As has been pointed out, more than 3 million children were at risk of hunger during the school holidays this summer because they were not getting their term-time free school meals. That is shameful. At the heart of the debate is the impact of the Government’s eight years of unrelenting and indiscriminate austerity. Universal credit is failing in many of our constituencies, and the urgent question on it the other day was really interesting. There should be preferential options for the poor when we make public policy in our country, and universal credit should have a preferential option for those who are in the poverty of having mental health problems. Its impact on those people causes much stress and tips them over the edge.

More than 4 million children are growing up in poverty. My hon. Friend the Member for Stoke-on-Trent North made an absolutely fantastic point on inequality, which I see in my constituency and other Members see in theirs. In some schools, 40% of children are not school-ready—they do not know about reciprocity or play or how to hold cutlery or pens, which my hon. Friend mentioned—but in others in my constituency, that figure is up to 80%, and growing, because of the austerity of the last few years.

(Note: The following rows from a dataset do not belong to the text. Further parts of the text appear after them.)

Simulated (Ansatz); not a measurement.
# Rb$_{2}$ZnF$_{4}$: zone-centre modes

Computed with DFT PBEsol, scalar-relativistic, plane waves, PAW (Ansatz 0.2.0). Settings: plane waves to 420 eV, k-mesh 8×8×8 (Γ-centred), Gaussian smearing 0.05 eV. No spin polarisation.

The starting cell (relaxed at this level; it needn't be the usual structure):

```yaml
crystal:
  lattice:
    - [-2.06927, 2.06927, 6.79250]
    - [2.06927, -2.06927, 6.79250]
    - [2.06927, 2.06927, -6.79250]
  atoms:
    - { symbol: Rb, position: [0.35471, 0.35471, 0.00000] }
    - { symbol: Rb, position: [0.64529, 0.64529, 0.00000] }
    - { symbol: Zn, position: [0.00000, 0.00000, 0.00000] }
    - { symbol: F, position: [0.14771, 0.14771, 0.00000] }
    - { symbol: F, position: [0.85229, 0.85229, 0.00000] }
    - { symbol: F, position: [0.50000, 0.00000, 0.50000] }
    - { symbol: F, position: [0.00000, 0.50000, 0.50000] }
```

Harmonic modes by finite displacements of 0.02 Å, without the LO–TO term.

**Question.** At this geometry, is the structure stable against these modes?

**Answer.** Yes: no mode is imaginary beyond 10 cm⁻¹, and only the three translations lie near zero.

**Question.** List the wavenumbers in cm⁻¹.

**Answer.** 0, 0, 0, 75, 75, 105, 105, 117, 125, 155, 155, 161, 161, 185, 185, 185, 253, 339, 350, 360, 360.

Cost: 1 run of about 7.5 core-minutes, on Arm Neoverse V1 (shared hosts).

More than 1 million people now go to food banks, and the situation is predicted to get worse. The Institute for Fiscal Studies says that the number of children living in poverty is likely to soar to a record 5.2 million over the next five years. Government Members should hang their heads in shame that families in that situation cannot afford to feed their children in the school holidays.

It is interesting how, in our city, Mr Stringer, schools compete over which of our two great teams runs their holiday club. Schools generally choose the team that provides the most free school meals, because that is what some of our schools desperately need. The football clubs are having to look at this in their summer holiday provision in our cities.